The symmetric Dirichelet (hyper)prior is a (hyper)prior on state frequencies. It allows characters in a matrix to have varying equilibrium character frequencies. This, in turn, allows those characters to have different transition rates due to the relationship between number of expected changes and equilibrium frequency (slides 55-59). In the case of binary characters, a discrete beta distribution can be used as a prior on the state frequency. This distribution is constrained to be symmetric, meaning that if you have some characters with a high 0 to 1 transition probability, it is assumed you also have some with a high 1 to 0 probability (so it is important to randomize the assignment of states to 0 and 1). You can see different shapes of this prior on slides 60-68.

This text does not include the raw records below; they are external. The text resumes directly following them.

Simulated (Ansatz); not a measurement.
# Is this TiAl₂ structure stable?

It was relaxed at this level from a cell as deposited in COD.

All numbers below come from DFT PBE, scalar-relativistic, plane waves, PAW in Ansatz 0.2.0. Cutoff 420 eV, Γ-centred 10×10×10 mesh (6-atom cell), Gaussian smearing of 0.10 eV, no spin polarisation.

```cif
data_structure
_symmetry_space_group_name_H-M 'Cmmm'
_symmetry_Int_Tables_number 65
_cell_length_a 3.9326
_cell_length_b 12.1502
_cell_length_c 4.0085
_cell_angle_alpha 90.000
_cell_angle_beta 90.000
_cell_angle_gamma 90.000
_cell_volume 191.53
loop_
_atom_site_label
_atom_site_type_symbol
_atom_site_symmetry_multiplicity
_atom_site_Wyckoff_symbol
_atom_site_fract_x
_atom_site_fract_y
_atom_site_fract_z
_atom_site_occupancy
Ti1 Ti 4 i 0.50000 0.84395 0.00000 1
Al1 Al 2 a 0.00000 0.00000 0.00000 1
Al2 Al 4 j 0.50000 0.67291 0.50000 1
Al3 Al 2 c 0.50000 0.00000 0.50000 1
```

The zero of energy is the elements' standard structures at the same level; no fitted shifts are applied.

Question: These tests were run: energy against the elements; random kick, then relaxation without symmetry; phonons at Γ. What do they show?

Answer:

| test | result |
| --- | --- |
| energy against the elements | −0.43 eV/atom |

The first thing we did was a little model-fitting on empirical datasets. We used fixed values for the symmetric Dirichlet - we did not specify any distributions from which the parameter of the distribution is drawn (i.e., we used this as a prior, not a hyperprior). We used Bayes Factor comparisons to see if some datasets favored a prior that allows asymmetrical transitions between states. About half of the datasets we looked at did (slides 81-83)! For many datasets, applying this change to the model made little or no difference to the tree estimated (slide 86-87). But for some, it mattered quite a lot. But with these empirical datasets, we don't know the true tree, so can't say that a different tree is necessariy better.

So we turned to simulations. We simulated data according to four different parameterizations of the symmetric Dirichlet: one that conforms to the default Mk assumption of equal rates, one that favors this assumption, one that assumes characters will come from all possible values of asymmetry, and one that assumes characters will favor asymmetric transitions. We simulated along two trees, a simple eight-taxon tree and one empirical tree.

Firstly, the generating model is highly detectable (slide 89), meaning we can use Bayes Factor model fitting to find the true model easily. This is good for empirical researchers! Detectable models are easier to not misspecify.

Secondly, when the problem is easy, such as when we do not have missing data, choosing the right prior matters (slides 92-93). If your characters demonstrate strictly symmetrical transition rates between states, using a prior assumes the opposite causes your estimations to be pretty bad. But specifying a prior that doesn't punish this assumption severely doesn't hurt you that much.

Lastly, when the problem is hard, getting the prior right matters a lot. On slides 96-98, what we see if that error is much higher when we have missing data (especially structured missing data) and model misspecification working in concert.

What's the bottom line?

Choosing the right prior matters for estimation of trees using the Mk model. How much it matters depends on how challenging your dataset is. But I highly encourage all of you to give using different values a whirl and to use Bayes Factor model fitting to choose the best-fit prior. I've made a website for my paper. In the zip that you download, or the github repo linked there, you can find sample MrBayes blocks showing different priors to try out.

Also in the repository (or zip file) is a script called test_symDir.py. This script can be called to calculate the likelihood of a character along a four-taxon with different values of the symmetric Dirichelt prior. For example, if you wanted to calculate the likleihood of this character under the symdirihyperpr = fixed(2), one of the simulation conditions, type:

python test_symDir.py 2 2

and you should receive the output

pi0 ~ Beta(2.00000, 2.00000) divided into 5 equal-volume categories
  categ 1: pi0 = 0.19580, pi1 = 0.80420, logLike = -3.51177
  categ 2: pi0 = 0.36326, pi1 = 0.63674, logLike = -3.32104
  categ 3: pi0 = 0.50000, pi1 = 0.50000, logLike = -3.29225
  categ 4: pi0 = 0.63674, pi1 = 0.36326, logLike = -3.32104
  categ 5: pi0 = 0.80420, pi1 = 0.19580, logLike = -3.51177
log-likelihood = -3.38676984928

This helpful script, written by Dr. Paul Lewis, illustrates how the prior affects character likelihoods. If you're still trying to wrap your head around the relationship between this prior and the results of an analysis, try playing with this script. The differences in likelihood score can be quite large for just this one character on a small tree. This script depends on the numpy and scipy libraries.